By Tony Davis – Atlanta Gold and Coin Buyers
One of the most popular ways to invest in gold is through exchange traded funds; more commonly referred to as ETFs. There are a few reasons why individuals choose to invest in this form of gold. Most obvious is the convenience of being able to purchase shares through a brokerage account with a couple of keystrokes from a computer. Secondly, it’s possible to invest in shares that are a fraction of standard size gold coins and bars, which provides a bit more flexibility. Thirdly, the expenses associated with investing in ETFs are minimal. Lastly, the round-trip commission associated with buying and selling gold through ETFs are nominal on an annual basis.
While on the surface, investing in gold ETFs may sound like the ideal investment, the fact of the matter is that investing in gold ETFs is a very risky proposition; much more than you may have realized. In this article, we’ll share with you some of the potential pitfalls associated with investing in gold ETFs and why we believe that an investment in physical gold coins and bullion is a superior option.
Investing in ETFs is a way to invest in the gold futures market – not physical gold bullion. Most individuals that purchase shares of a gold ETF are speculating that the price of gold will go higher in the short term or are using the ETF as a hedge. When you sell your shares or exit a position in an ETF, you typically receive the cash equivalent of the total market value of your position as opposed to physical delivery of gold bullion. Only in certain situations are you eligible to receive physical delivery of your holdings. This option is typically only available for individuals or companies that own a significant number of shares, and only to the extent that physical bullion is available for delivery.

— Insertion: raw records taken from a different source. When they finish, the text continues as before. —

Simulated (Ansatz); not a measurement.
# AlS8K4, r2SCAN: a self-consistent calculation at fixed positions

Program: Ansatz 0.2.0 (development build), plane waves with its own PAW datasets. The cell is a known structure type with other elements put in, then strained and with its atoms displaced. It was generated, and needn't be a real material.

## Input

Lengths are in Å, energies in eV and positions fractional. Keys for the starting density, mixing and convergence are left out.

However, the fact of the matter is that most individuals that sell their position in an ETF are in search of the cash equivalent of their investment as opposed to physical delivery of the bullion. This relatively low physical delivery request allows gold ETFs to continue to operate. But as alluded to above, if needed or requested, the fund that you invest in may not have enough physical bullion on hand to meet redemption requests.
If the purpose of investing in an ETF is to hedge against a declining dollar and provide stability and security, an ETF is not a good option.
As we’ve discussed in the past, the amount of physical bullion held by the large COMEX bullion banks, such as JP Morgan and HSBC, is not sufficient to meet a large physical delivery request. In fact, at the moment, COMEX gold bullion eligible for physical delivery is at its lowest level ever at 351,519 ounces.
In isolation, over 350,000 ounces of physical bullion sounds fairly substantial; however, this compares to aggregate gold open interest of 43.5 million ounces! In other words, the current market value of ETF shares held by individuals and companies is roughly $47.4 billion. You don’t have to be a math major to realize that gold ETFs are currently leveraged at a staggering ratio of 124 to 1. Considering that Lehman Brothers had a leverage ratio of approximately 35 to 1 when it filed for bankruptcy, this is certainly a reason for concern. In fact, we believe that it’s a house of cards that will ultimately collapse when there’s a crisis or a substantial request for physical delivery.
As more individuals come to realize that gold ETFs are highly leveraged (to put it mildly), the more likely that investors will begin exiting their positions. Once individuals lose faith in the gold futures market, the gold futures price will sink like a rock, and will likely blow through any stop losses that you have in place.
How to Invest in Gold
In our opinion, there’s only one way to invest in gold, and that’s through physical gold bullion and coins. We have shared with our readers in the past various gold coin and bullion options that they may want to consider. Many gold coin and bullion options exist; however, we recommend that investors stick with low premium, recognizable and highly liquid options, such as gold bars produced by name brand mints and popular gold coin options, such as gold eagles, gold maple leaf coins, gold krugerrands and gold buffalos, just to name a few.
Your round-trip premium on these coins will be roughly 5% – 7% (assuming that you purchase your gold coins and bullion through a low cost provider), which is reasonable and actually compares favorably with the expenses associated with ETFs and mutual fund expense ratios and other fees (assuming that you plan on holding your coins and bullion for any considerable amount of time). The most important benefit with respect to investing in physical bullion is that you have the items in your possession and aren’t relying on a gold futures market that is highly leveraged and is subject to unraveling.
In summary, we have shared with you some of the potential pitfalls associated with investing in gold through an ETF.
First and foremost, rarely do ETF’s settle contracts in the form of physical bullion.
Secondly, the amount of physical bullion supporting the number of shares outstanding tends to vary and oftentimes isn’t sufficient to meet physical delivery requests.
Thirdly, gold ETFs are oftentimes highly leveraged. At this point in time, the amount of eligible gold for physical delivery is at its lowest level ever while contracts outstanding are valued at approximately $47.4 billion. The current ratio of 124 to 1 is extremely concerning and is at a level at which most companies have gone bankrupt in the past.
Considering the above, we believe that an investment in gold ETFs is a very risky proposition. Rather, we recommend that you invest in low premium gold bullion coins from recognized mints and manufacturers.